Google’s big announcement that it will offer ultra-high-speed Internet and fiber television in Kansas City later this year seems, at first glance, to be a story about Internet consumers. But the story has a couple of interesting angles for the social sector as well. A year ago, Google announced that it would wire one city in America with “Google Fiber,” an Internet service 100 times faster than high-speed services available in most parts of the country. Google choose Kansas City, Kan. as its first site and later said Kansas City, Mo. would also be included in the demonstration project. Google and the two cities have talked about how the service could spark economic development, build neighborhoods and communities, and help arts, health care and cultural groups do innovative new things.
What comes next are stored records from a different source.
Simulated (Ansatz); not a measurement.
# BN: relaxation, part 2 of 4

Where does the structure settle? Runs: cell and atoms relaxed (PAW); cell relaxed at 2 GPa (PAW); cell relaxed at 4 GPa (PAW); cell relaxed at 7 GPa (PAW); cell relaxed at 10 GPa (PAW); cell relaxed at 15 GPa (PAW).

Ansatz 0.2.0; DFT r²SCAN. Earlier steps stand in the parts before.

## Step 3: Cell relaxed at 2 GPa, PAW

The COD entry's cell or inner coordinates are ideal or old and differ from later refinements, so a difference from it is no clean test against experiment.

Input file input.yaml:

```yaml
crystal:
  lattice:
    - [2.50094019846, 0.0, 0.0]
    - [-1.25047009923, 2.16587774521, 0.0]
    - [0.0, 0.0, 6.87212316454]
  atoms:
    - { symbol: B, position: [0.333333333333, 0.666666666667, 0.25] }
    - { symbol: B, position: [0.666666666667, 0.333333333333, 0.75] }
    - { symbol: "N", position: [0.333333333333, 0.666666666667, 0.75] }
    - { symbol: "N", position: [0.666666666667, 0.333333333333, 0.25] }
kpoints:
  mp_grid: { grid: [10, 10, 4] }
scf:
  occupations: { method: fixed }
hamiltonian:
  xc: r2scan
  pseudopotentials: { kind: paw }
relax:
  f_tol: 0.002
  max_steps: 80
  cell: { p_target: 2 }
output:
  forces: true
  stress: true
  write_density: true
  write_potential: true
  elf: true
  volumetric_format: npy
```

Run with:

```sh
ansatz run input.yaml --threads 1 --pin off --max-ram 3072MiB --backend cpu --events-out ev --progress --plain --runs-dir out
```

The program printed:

Google’s recent announcement included a new plan that would allow residents to connect to the Google Fiber network for both Internet and television. Google also tossed out a new term: “fiberhood.” It divided up the initial areas of each state’s Kansas City into sectors where neighbors can, essentially, work together to compete for the service. The first “fiberhoods” to get 40-80 households to sign up will be the first to get the service. There are several interesting aspects to this competition:

  • Reducing the digital divide: Google is addressing a Mayors’ Bistate Innovation Team report calling for Google and the cities to work together to lessen the digital divide. Under the fiberhood concept, if enough people in the neighborhoods agree to sign up for a two-year contract at $120 a month for TV and Internet, anyone in the neighborhood can get average-speed broadband for free (after paying a $300 connection fee, that is).
  • Local nonprofits and institutions benefit from the creation of the fiberhood. When a neighborhood gets wired for ultra-high-speed Internet, schools, libraries, public safety services and health care institutions also get wired—for free. That means there will be a chance to see how those organizations can use the superfast Internet connections to serve their communities better.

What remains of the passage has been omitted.